I took a good look at my life and thought of what I wanted. Then I came to a conclusion. Most of my life, I spent it worrying about what I don't want to happen. It was time when I focus on what I want to happen. Law of Attraction, yadda yadda, universe, all that stuff.
Also I'm so done doing things because I want to do something but people find it unrealistic. But people don't make the decision for me. I make the decision for me. I'm just so done, let me do my thing. And this time, I am happier and more focused on it.
Now I've made a decision to go after what I want. And I believe it's all coming to me fast.
The problem is, I feel like something's holding me back. What was it? I'm always confident about getting the things I want. Then I hear a "but..." from my old beliefs. "But this, but that." It is then I ask myself, "Why the buts?". More than often, I get silence for an answer. As much as I want to respond, nothing comes out.
I am very conscious of what I fear and worry about. The moment they pop up, I question myself before it gets tougher. Every time, I leave a blank answer inside. There is so much left unresolved, and I end up in this vicious cycle of negativity I kept battling then.

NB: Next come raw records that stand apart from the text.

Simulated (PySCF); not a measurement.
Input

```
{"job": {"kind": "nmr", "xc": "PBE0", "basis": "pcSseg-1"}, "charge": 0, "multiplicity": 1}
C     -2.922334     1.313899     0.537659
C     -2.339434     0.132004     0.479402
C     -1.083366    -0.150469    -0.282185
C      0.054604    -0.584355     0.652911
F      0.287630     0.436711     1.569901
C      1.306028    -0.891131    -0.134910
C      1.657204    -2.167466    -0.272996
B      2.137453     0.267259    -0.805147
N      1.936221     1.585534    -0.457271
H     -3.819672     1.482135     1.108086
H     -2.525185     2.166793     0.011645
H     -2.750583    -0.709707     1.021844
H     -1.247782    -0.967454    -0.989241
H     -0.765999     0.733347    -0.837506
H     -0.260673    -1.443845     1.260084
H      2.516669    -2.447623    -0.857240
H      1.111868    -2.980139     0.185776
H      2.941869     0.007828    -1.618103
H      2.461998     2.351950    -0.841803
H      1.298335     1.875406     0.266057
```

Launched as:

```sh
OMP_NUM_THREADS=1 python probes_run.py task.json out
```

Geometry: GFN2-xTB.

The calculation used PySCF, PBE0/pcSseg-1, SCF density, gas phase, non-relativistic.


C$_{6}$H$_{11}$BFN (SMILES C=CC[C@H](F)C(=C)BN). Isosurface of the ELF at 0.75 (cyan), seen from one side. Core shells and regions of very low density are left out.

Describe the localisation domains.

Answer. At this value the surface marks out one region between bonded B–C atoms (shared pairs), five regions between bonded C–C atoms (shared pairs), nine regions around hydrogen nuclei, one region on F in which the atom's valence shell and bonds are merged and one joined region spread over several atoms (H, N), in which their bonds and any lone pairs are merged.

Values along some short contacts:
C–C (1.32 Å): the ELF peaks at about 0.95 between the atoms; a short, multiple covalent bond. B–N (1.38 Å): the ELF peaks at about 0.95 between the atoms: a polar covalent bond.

People are going to ask me what I'm going to do next after I leave my old work. Anyone would answer stuff like "I'm going to look for jobs", "I'm gonna rest for a while", or "I'm gonna go back to school." I'm gonna answer... "I'm gonna clean my room." Imagine the laughs I'll get. Or the confusion I'll earn. All I know is that I have to let go of materials that I don't need, keep what I do need.